How do I pick a Graphics Card?

4 minute read

The graphics card has evolved from just rendering graphics on screen to also having a powerful on-board processor. That’s why you’ll commonly see a graphics card being referred to as a GPU, a Graphical Processing Unit.

Choose a Graphics Card in 5 Steps:

There are many technologies that make a great graphics card and learning how it all works together will help you choose the perfect card for you.

Manufacturers like ASUS, Gigabyte and EVGA produce their own brand of graphics card. They differ from each other in terms of their memory type, speed and bandwidth as well as the heatsinks used.

All these cards are powered by either NVidia or AMD GPU’s. The GPU is responsible for all the mathematical calculations needed to render the pictures you see on your screen and is what drives your graphics experience.

Do you need a separate Graphics card? The processor you’ve already chosen will include a GPU in the processor, all in one chip. Intel calls this integrated graphics and AMD calls this an APU (Accelerated Processing Unit). These are really useful for business and budget PCs that only need things like HD video and general computer use.

Step 1: Look at the GPU first then the brand

NVidia’s current range of GeForce 700 and 900 series and AMD’s Radeon R7 and Radeon R9 series are a good starting point to pick your GPU. Higher model numbers like GT 720 and GTX 950 (NVidia) or 360 and 390 (AMD) indicate newer GPU’s.

AMD’s Radeon R7 and Radeon R9 series and NVidia’s GeForce 700 and 900 series is a good place to start looking for graphics cards

Also look out for the GPU’s clock speed – put simply higher numbers show that the GPU is faster at doing the maths – exactly what you want for drawing graphics to your screen.

Which series and model of GPU you pick will depend on your intended use and the size of your budget.

Step 2: Compare Memory Types, Clock Speeds and Bit Rates

Data ready to be processed by the GPU is held on the graphic card’s own dedicated memory chips called GDDR3 and GDDR5. These chips run at higher clock speeds compared to normal desktop memory.

GDDR5 is newer and faster than GDDR3 because it is able to move more data at higher speeds on the GPU. Data can be transferred 4 times per clock cycle, so to make the numbers look bigger, manufacturer’s list clock speeds at 4x the actual clock speed.

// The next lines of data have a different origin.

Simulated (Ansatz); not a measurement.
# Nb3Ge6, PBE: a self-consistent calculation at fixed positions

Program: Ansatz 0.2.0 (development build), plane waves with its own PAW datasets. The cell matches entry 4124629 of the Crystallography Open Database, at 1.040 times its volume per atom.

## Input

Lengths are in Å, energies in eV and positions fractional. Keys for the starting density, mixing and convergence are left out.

For example, the graphics card I’ll be using for in this build, the 2GB EVGA NVidia GT 740 card is listed as having a memory clock speed of 5000 MHz (sometimes listed as the effective clock speed). The actual clock speed is 1250 MHz (5000 MHz /4), whatever value you use to compare graphics cards make sure you’re using the same value.

More memory is good but more bandwidth is better. Bandwidth is the amount of data that the GPU can access on the memory bus and is listed as the memory bit rate on the graphics card. Standard rates are 64 bit and 128 bits but higher end cards have much higher bit rates.

In summary, the amount of memory on a card is important but also look at the type (GDDR3 or GDDR5), the actual memory clock speed and the memory bit rate (bandwidth – higher is better)

Step 3: Pay attention to the number of CUDA Cores (NVidia) and Shaders (AMD)

The GPU has to work out how to shade 3D objects on screen to show how light affects them to make them look as realistic as possible. Although NVidia and AMD have different names for these technologies, they essentially to the same complex processing tasks.

The more number of CUDA cores or shaders the better the GPU is at rendering great images, this is especially important for gaming where frames per second (FPS) are important or graphics intensive applications.

Are you in the Frame? Think of your favourite cartoon, the images are drawn individually with slight variations between each image (a frame) and then those images are put together in sequence at speed. This ‘tricks’ your eyes into thinking you’re seeing moving images, in other words animated cartoons. If we decrease the speed your eyes will see a lag between the moving images. A graphics card works in the same way – in documents the moving images hardly change but in games the speed of those moving images (the frame rate) is crucial.

Step 4: Look for cooler TDP values

Just like the CPU, the GPU produces heat from all the processing that it does, which is indicated by its TDP value. These values tell us the power needed to keep the GPU at an acceptable temperature, so logically the more power needed the more heat the GPU is producing.

Look for low TDP values so that less cooling systems and fans are required, not only is cooling more costly but makes your computer noisier.

Step 5: Check compatibility and the ports on the card

Graphics cards slot into the motherboard’s PCI Express (PCIe) slots, which communicate with the motherboard’s bus (data channels) at different speeds depending on the version of the slot (2.0 or 3.0) and the width of the slot (x8, x16 or more).

Make sure there are one of these slots available on your motherboard and ideally support the maximum PCIe version and width of the card.

Also make sure that your power supply has a spare and correct power connector for the graphics card (usually an 8 or 4 pin power connector). Double checking the dimensions of the card to make sure it fits into your computer case will also avoid any wrongly ordered cards.

Lastly and most obviously check the ports (HDMI and DVI) on the card itself, the resolutions supported and how many monitors can be plugged in at the same time.

For example, the card I picked has a mini HDMI port and so I knew to order a mini HDMI cable as well.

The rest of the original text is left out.